Calculating the Forces on a Charged Particle in an Electric and Magnetic Field

[quik]

Homework Statement

A magnet produces a 0.40 T field between its poles, directed horizontally to the east. A dust particle with charge q = -8.0×10^-18 C is moving vertically downwards with a speed of 0.30 cm/s in this field. Whilst it is in the magnetic field, the dust particle is also in an electric field of strength 1.00×10^-2 V/m pointing to the north.

(a) What is the magnitude and direction of the magnetic force on the dust particle?
(b) What is the magnitude and direction of the electric force on the dust particle?
(c) What is the magnitude of the net force on the dust particle?

Homework Equations

F=|q|vB

F=(k|q1q2|) / r^2

B=E/V

The Attempt at a Solution

a) Magnitude: F=|q|vB = (-8 x 10^-18 C)(-0.003 m/s)(0.4 T) = 9.6 x 10^-21 N
Direction: Since the velocity is south and the force must be perpendicular to the velocity, the force must lie in a plane perpendicular to the north/south axis.

b) I know it has to do with "1.00 x 10^-2 V/m" but all I could do with it was:
Magnitude: B=E/V --> (1.00 x 10^-2 V/m) / (0.003 m/s) = 3.3(repeating) T
Direction: North

c) Would the net force be the sum of answers "a" and "b" or would it be:
Net force = sqrt(a^2 + b^2)
a: being the force in a)
b: being the force in b)


Thank-you.

 

[alphysicist]

Hi quik,

Homework Statement

A magnet produces a 0.40 T field between its poles, directed horizontally to the east. A dust particle with charge q = -8.0×10^-18 C is moving vertically downwards with a speed of 0.30 cm/s in this field. Whilst it is in the magnetic field, the dust particle is also in an electric field of strength 1.00×10^-2 V/m pointing to the north.

(a) What is the magnitude and direction of the magnetic force on the dust particle?
(b) What is the magnitude and direction of the electric force on the dust particle?
(c) What is the magnitude of the net force on the dust particle?

Homework Equations

F=|q|vB

F=(k|q1q2|) / r^2

B=E/V

The Attempt at a Solution

a) Magnitude: F=|q|vB = (-8 x 10^-18 C)(-0.003 m/s)(0.4 T) = 9.6 x 10^-21 N
Direction: Since the velocity is south and the force must be perpendicular to the velocity, the force must lie in a plane perpendicular to the north/south axis.
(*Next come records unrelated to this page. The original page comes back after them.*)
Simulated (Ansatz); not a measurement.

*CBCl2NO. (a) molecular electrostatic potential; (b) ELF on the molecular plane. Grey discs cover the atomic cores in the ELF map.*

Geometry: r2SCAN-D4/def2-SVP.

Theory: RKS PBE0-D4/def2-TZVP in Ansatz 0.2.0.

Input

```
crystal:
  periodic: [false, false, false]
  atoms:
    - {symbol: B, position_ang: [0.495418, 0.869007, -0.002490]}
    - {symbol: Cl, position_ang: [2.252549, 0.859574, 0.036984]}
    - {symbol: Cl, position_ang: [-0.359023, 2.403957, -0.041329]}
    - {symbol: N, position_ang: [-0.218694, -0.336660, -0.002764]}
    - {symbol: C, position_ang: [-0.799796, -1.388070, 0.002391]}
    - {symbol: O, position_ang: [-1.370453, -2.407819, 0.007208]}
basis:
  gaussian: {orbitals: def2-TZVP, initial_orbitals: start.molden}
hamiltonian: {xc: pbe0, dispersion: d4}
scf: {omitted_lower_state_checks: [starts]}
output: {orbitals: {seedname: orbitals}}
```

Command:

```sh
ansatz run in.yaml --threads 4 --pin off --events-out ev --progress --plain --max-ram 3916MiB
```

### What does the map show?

Okay; now you can use the right hand rule and the charge of the particle to determine whether the force is to the north or the south. What do you get?

b) I know it has to do with "1.00 x 10^-2 V/m" but all I could do with it was:
Magnitude: B=E/V

No, I don't believe this equation applies here. You need the relationship between electric force and electric field. What equation is that?

--> (1.00 x 10^-2 V/m) / (0.003 m/s) = 3.3(repeating) T
Direction: North

c) Would the net force be the sum of answers "a" and "b" or would it be:
Net force = sqrt(a^2 + b^2)
a: being the force in a)
b: being the force in b)

If the two forces to be added are parallel or anti-parallel, you will either add or subtract the magnitudes to find the total magnitude; if the forces are perpendicular, you use the pythagorean theorem to find the magnitude.

Thank-you.

 

[quik]

Hello alphysicist, thanks for replying.

Okay; now you can use the right hand rule and the charge of the particle to determine whether the force is to the north or the south. What do you get?

I'm a little confused here, I thought:
+z axis = out of screen
+x axis = B
-y axis = v

But if the force is either North or South, since the velocity is going south, wouldn't it be north?

No, I don't believe this equation applies here. You need the relationship between electric force and electric field. What equation is that?

E = F/q --> F = Eq --> (1.00 x 10^-2 V/m)(-8 x 10^-18 C) = -8 x 10^-20 N

If the two forces to be added are parallel or anti-parallel, you will either add or subtract the magnitudes to find the total magnitude; if the forces are perpendicular, you use the pythagorean theorem to find the magnitude.

Would the net force be: (9.6 x 10^-21 N) + (-8 x 10^-20 N) = -7.04 x 10^-20 N ..?

Thanks again

 

[alphysicist]

Hello alphysicist, thanks for replying.



I'm a little confused here, I thought:
+z axis = out of screen
+x axis = B
-y axis = v

But if the force is either North or South, since the velocity is going south, wouldn't it be north?

This answer is correct, but it seems like you might be misunderstanding. The velocity is not to the south, it is vertically downwards. The force is perpendicular to both the velocity and the magnetic field (which narrows the choices down to two directions) and the right hand rule picks which one of those directions is correct.

E = F/q --> F = Eq --> (1.00 x 10^-2 V/m)(-8 x 10^-18 C) = -8 x 10^-20 N

That looks right (but I think you want to write it explicitly as a magnitude and direction).

Would the net force be: (9.6 x 10^-21 N) + (-8 x 10^-20 N) = -7.04 x 10^-20 N ..?

That looks right (but it is not quite in the form of a magnitude yet).

Thanks again

 

[quik]

This answer is correct, but it seems like you might be misunderstanding. The velocity is not to the south, it is vertically downwards. The force is perpendicular to both the velocity and the magnetic field (which narrows the choices down to two directions) and the right hand rule picks which one of those directions is correct.

Magnitude: 9.6 x 10^-21 N
Direction: North

That looks right (but I think you want to write it explicitly as a magnitude and direction).

Magnitude: -8 x 10^-20 N
Direction: South

That looks right (but it is not quite in the form of a magnitude yet).

[/QUOTE]

Magnitude: 7.04 x 10^-20 N
Direction: South

 

[alphysicist]

Magnitude: 9.6 x 10^-21 N
Direction: North



Magnitude: -8 x 10^-20 N
Direction: South




Magnitude: 7.04 x 10^-20 N
Direction: South

Magnitudes cannot be negative, but once you fix that everything looks right to me.